Monday, 18 November 2013

Advent: An experience of Eucharist

Advent is fast approaching and with it signifies the end of the Year of Faith. It is a great time of year to look back on our faith journey over the last twelve months as well as to prepare well for the celebration of the birth of Christ. Eucharistic is essential to our lives as disciples of Jesus Christ. It is Eucharistic which binds us together as one family, one body with Christ as the head. The Year of Faith saw many initiatives in parishes around the country and the World to reignite the flame of faith in us all, however, this was just the beginning. It was a time which allowed us to focus on our faith and what it means to us as individuals and as a community. The Year of Faith brought us a new Pope who from his first words has been a living embodiment of faith, faith in action. It is up to us, within our Faith Communities, to fuel and fan this flame of faith.

To help us reflect and to plan. I am republishing a series of reflections on St. Francis and the Eucharist, that we produced for the IEC. The first of these is 'Eucharist as a continual self emptying'. Each reflection is accompanied by a question to help guide us to greater 'communion with Christ and with one another' so that we have the opportunity to 'become what we receive'.

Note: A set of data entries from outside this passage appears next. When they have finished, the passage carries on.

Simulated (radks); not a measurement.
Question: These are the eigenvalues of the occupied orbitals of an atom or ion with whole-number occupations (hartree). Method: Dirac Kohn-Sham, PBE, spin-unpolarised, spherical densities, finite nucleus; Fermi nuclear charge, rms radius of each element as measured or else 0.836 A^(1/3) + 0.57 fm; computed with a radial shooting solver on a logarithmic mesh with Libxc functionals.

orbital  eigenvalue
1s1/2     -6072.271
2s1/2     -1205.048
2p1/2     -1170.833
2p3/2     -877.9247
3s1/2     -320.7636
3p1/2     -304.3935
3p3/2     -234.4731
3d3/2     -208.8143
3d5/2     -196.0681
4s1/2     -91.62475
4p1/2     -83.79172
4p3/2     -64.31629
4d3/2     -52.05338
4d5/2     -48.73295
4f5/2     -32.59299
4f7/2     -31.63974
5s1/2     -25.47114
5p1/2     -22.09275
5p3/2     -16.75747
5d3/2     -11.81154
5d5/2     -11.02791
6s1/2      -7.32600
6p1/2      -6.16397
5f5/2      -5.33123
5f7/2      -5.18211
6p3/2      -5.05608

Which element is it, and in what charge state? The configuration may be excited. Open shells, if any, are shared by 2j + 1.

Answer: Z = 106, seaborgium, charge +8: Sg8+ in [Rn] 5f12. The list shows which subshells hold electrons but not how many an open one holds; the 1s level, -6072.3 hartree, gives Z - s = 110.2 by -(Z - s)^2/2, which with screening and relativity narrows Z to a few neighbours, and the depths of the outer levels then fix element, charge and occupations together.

Part 1: Eucharist as a continual self-emptying


‘The Most High Father made know from heaven, through his Holy Angel Gabriel, this Word of the Father – so worthy, so holy and glorious – in the womb of the holy and glorious Virgin Mary, from whose womb He received the flesh of our humanity and frailty. Though He was rich, He wished, together with the Most Blessed Virgin, His mother, to choose poverty in the world beyond all else’ (Later Admonition, 2-6).
For Francis, the self-emptying act of God, the very act of taking on the weakness of humanity and, in turn, making it strong, was central to both his view of Eucharist and of how he orientated his own life. Ilia Delio OFS writes in his book The Humility of God: A Franciscan Perspective that, ‘Incarnation means that God takes on flesh. Jesus is the Word made flesh, a Word from which we could read the ultimate nature of God and of human nature itself’ (Delia, 2005, Pg 38). He continues that ‘the mystery of the Incarnation is that God bends down to meet us wherever we are. God is [both] Most High and most intimately related to us’ (Delia, 2005, Pg 52).
For Francis, Eucharist is a process of continual self-emptying. The first emptying occurred when the word became flesh, this continued in Christ’s choice to live a poor life of embodied humanness, it culminated in the Crucifixion and continues for us in the Eucharist, which makes Christ ‘s offering and self-sacrifice really and truly present to us each day.
As we begin our journey in faith, with Christ, along the pilgrim path towards Advent and Christmas, I pray that we may be granted the Grace to allow us to empty ourselves, making room in our hearts and lives for Christ; however He may present Himself to us.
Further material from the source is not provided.